I have been using Cypher and apoc methods to load CSV in AuraDB (in the Query tab), using github as my file location, but I need to load some sensitive data, so I need a better option.
I can import CSV files using the import tool, but then it appears that I need to use the GUI. Is there a way to access the files that I imported (using the Import tab), using Cypher and apoc load methods in the Query tab?
If you have your source files on something like AWS S3, would a pre-signed url work and satisfy your info sec needs?
I think it is always worth asking the following questions:
-
Is this a data integration/continuous flow for updating the graph? => A better implementation is maybe some code that runs as a lamda/function/event processor etc
-
Is this a batch etl flow? => Do you already use something like spark/databriks in your organisation for this?
I.e. LOAD CSV is not always the right option and it is certainly not your only option.
Hi Hakan,
Thank you for your response.
No, my company does not want me to use a pre-sign URL.
Based on your response, I perhaps did not phrase my question generally enough. I have CSV that I want to load into the database. How do I get it there? I don't want to use the Import tool because I don't want to use the GUI. I don't want to use a pre-signed URL.
@dana_canzano mentioned that I can use FTP. I asked to confirm that I can use it to load to AuraDB, and am waiting on a response. If I can, then that works for me.

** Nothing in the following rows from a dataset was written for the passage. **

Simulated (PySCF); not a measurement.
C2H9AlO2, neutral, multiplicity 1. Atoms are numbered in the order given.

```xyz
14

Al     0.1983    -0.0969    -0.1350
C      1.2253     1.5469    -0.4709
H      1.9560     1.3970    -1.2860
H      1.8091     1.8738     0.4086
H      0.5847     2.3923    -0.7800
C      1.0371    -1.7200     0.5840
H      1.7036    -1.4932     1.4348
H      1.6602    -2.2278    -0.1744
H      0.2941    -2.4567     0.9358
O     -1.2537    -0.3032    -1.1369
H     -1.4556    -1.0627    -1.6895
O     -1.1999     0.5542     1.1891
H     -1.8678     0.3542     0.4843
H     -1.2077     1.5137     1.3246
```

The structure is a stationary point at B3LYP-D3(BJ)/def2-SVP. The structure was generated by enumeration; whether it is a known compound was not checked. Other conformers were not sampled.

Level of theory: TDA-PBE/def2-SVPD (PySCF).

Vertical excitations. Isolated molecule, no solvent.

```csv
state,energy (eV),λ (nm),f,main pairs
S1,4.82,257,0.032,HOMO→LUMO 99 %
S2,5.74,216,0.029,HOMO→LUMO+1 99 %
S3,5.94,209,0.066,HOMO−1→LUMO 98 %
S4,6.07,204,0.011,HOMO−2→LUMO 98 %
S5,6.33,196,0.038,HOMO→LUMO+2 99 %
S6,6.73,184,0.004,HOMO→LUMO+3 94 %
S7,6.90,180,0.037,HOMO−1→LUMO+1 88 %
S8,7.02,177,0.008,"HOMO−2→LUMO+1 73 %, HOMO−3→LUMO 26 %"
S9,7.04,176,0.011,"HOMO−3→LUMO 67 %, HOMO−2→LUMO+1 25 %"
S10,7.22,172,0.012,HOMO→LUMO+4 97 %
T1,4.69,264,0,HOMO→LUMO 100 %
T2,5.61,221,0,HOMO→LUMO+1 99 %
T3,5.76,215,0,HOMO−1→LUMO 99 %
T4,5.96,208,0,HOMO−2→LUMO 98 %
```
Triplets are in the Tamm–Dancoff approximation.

Let's say I use a lamda/function/event processor, I still am unclear how I can securely transmit the data.
Other people in my organization use Spark. A Data Analyst told me that he is able to mask the data that way. But most of the official Neo4j literature states that my options are:
- Import a database (limit 4 GiB)
- Import a flat file from a public website
- Pre-signed URL (which is a variation on option 2(
- Use the import tool, which means using the GUI.
Can you point me to other Neo4j literature describing other alternatives?
So, returning to my question: is there a
Got you! Thanks for providing some extra context. I think we should rule out load csv. Why? Because then you end up in a situation of "how can aura db securely access my csv/data" and it is better to flip that around to "how can my applications securely access aura" (answer may be to access the aura db through a private endpoint/aura enterprise feature Security - Neo4j Aura).
In terms of finding documentation and examples for how to build an application that writes to the database:
- Spark/Databricks connector: Neo4j Connector for Apache Spark - Neo4j Spark
- Write a small script/function to push data = use the neo4j driver for the programming language you choose: Create applications with Neo4j - Neo4j Documentation
I have used the Python Neo4J driver, but in the method I used, I still load a CSV. At the stage of maturity that my organization, we still want to use CSV's. I am having trouble believing that that this method, which is the most well-documented, cannot be done securely.
As to the FTP option that @dana_canzano proposed, does this work with AuraDB?
Pick up a tool like pandas
import pandas as pd
then load you csv file using:
artists_df = pd.read_csv('artists.csv')
then run your query:
records, summary, keys = driver.execute_query(
'''
unwind $rows as row
merge (a:Artist{name: row[1], year: toInteger(row[2])
return count(*) as rows_processed
''',
database_=DB_NAME,
routing_=RoutingControl.WRITE,
rows = df_artists.to_dict('records')
)
You can borrow bits and pieces from here notebooks/load-neo4j.ipynb at main · lqst/notebooks · GitHub
Then make sure your code runs on a server/lambda etc that have the right permissions to your source data and to the database instance/private endpoint.
1 Like
Thanks for the reply.
I want to see if I am understanding your proposal correctly.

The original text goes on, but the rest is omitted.